My grandmother had a friend named Maxine, who had been on her death bed as long as I could remember. For a dying person, I thought, Maxine was quite involved in life. She belonged to a local homemakers club like most of the other empty-nester housewives in our gossipy mountain-hugged valley. Maxine was also a regular Sunday service church go-er at the historic Baptist Church on the corner of Grand Avenue and Seventh Street where she had grown up,been married, had her children baptized, and cried her final farewell to her husband at his funeral.
Maxine’s typical 1950's square three bed room home with a large plate glass window in the L-shaped living room and a wooden framed carport just off the kitchen was blue. The inside, outside, all the furnishings, and carpets were various hues of blue. Her sofa, which was covered in clear plastic that crackled and made my legs sweat when I sat on it in a skirt, donned an upholstered covering of crushed blue velvet. Not the rich dark romantic blue reminiscent of
Renaissance Italy, but a shade of baby blue that one would expect to find lining a silver casket opened for the last viewing.
The familiar smells of day old grease mingled with Avon perfume polluted every room of Maxine’s house, just like my grandmother’s. These golden ladies fried everything from a good grade of T-bone steak to butcher block bologna in cast iron skillets, then “saved” the grease in a Corelle coffee cup in the back of the refrigerator. It still remains an unsolved mystery to me what the treasured stale grease was actually saved for.
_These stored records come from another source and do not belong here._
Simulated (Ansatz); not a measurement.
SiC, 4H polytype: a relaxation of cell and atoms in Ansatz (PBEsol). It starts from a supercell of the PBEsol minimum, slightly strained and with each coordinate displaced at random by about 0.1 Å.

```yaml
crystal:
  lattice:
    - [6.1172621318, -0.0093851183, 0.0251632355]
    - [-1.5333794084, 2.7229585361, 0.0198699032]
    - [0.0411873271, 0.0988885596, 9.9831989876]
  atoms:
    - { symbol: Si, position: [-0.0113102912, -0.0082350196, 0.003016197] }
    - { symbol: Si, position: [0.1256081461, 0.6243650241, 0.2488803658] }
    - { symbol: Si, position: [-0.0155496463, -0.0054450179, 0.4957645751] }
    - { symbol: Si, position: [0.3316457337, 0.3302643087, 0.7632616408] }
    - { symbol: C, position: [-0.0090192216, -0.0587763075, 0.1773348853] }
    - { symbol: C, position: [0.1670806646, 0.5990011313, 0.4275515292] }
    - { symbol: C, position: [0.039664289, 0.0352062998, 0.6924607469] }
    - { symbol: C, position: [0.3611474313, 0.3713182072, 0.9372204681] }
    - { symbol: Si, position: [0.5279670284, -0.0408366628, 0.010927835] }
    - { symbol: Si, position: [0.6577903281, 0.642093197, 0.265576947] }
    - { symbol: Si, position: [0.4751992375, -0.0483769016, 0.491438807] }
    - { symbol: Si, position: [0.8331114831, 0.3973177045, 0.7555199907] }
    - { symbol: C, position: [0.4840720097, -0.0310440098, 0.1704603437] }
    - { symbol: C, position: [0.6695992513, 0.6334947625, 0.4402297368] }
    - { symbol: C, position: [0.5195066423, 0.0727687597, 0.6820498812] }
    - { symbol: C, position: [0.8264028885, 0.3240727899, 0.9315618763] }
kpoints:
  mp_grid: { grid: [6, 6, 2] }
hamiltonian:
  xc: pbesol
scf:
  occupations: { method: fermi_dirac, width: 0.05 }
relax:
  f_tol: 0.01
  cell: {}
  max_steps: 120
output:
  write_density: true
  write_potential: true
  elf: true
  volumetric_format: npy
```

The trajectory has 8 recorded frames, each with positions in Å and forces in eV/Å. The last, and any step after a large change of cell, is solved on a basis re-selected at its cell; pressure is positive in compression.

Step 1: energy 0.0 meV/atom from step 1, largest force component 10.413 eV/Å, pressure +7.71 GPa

Maxine collected salt and pepper shakers; in cabinets, on shelves, and in boxes. She had hundreds of sets, all complete, the salt shakers with larger more numerous holes and the pepper shakers with smaller holes less in number, or sometimes just one large hole on the top.
Considering Maxine was in poor health and dying she began distributing her cherished possessions to family, friends, and loved ones. She stated that family and loved ones are definitely two separate groups of people. Family members are the people who send Christmas cards every December, show up at family reunions with some fabulous new hair style and a delicatessen chicken, but never bother to call any other time of the year. Loved ones are those who bring chicken noodle soup to nourish a cold, boxes of divinity at the holidays, and will help clean or drive if one is in need. Friends, according to Maxine, are the ones who can open the back door without knocking, appreciate how a person looks in a bathrobe and curlers, and help themselves to a cup of coffee without asking because they know exactly where everything is in your house, and you, in theirs. My grandmother was such one of these back door friends that were so precious to Maxine, and me, well, I was the granddaughter of her friend. I knew where the milk and cookies were in Maxine’s kitchen and I also could find the peppermint sticks in the depression glass candy dish on the end table in the living room. I had mastered the skill of lifting the lid straight up off the cylindrical container, whisking out a stick or two of cool pink and white striped candy, and silently replacing the top without anyone, Maxine or my grandmother, missing a morsel of neighborhood gossip to chide me about eating sugar before lunch.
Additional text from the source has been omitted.